Twitter app tracks flu outbreaks in real time
What people in your city are Tweeting could help you predict your odds of coming down with the flu … or avoiding areas where it seems that lots of people are getting sick.
A combination of machine learning and natural language understanding strategies can help us use computers to analyze the content of Tweets from any given geographical area, according to Adam Sadilek, a computer scientist at the University of Rochester. Such an application can identify hot spots where lots of people are Tweeting things like, “Home sick today” or “Think I’m going to throw up.”

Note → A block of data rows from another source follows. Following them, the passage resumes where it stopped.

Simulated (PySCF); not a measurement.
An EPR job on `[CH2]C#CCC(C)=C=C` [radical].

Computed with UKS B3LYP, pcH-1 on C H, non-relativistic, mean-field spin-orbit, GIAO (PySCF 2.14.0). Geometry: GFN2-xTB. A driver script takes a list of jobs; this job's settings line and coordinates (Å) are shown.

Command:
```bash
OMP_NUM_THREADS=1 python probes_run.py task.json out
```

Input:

Sadilek and his team have rolled out sample heatmaps for a half-dozen cities — including New York, London and Cape Town — that use the app to show the distribution of Tweets likely to indicate a case of the flu (such as, “Think I’m getting sick :(“) and other Tweets featuring the word “sick” that are less likely to be flu-related (for example, “Party last night was sick”). The most flu-suspicious Tweets are tagged in red.
“The more red an area is, the more people are afflicted by flu at that location,” Sadilek’s website explains. “We show emergent aggregate patterns in real-time, with second-by-second resolution. By contrast, previous state-of-the-art methods (including Google Flu Trends and government data) entail time lags from days to years.”
That real-time capability could prove invaluable in tracking flu outbreaks and other epidemics, even if the app isn’t entirely “smart” yet (for instance, it red-tags some non-flu-related Tweets like, “Damn I wulda been sick if I woke up n had a ticket”).
“Since a large fraction of (T)weets is geo-tagged, we can plot them on a map, and observe how sick and healthy people interact,” Sadilek’s website states. “Our model then predicts if and when an individual will fall ill with high accuracy, thereby improving our understanding of the emergence of global epidemics from people’s day-to-day interactions.”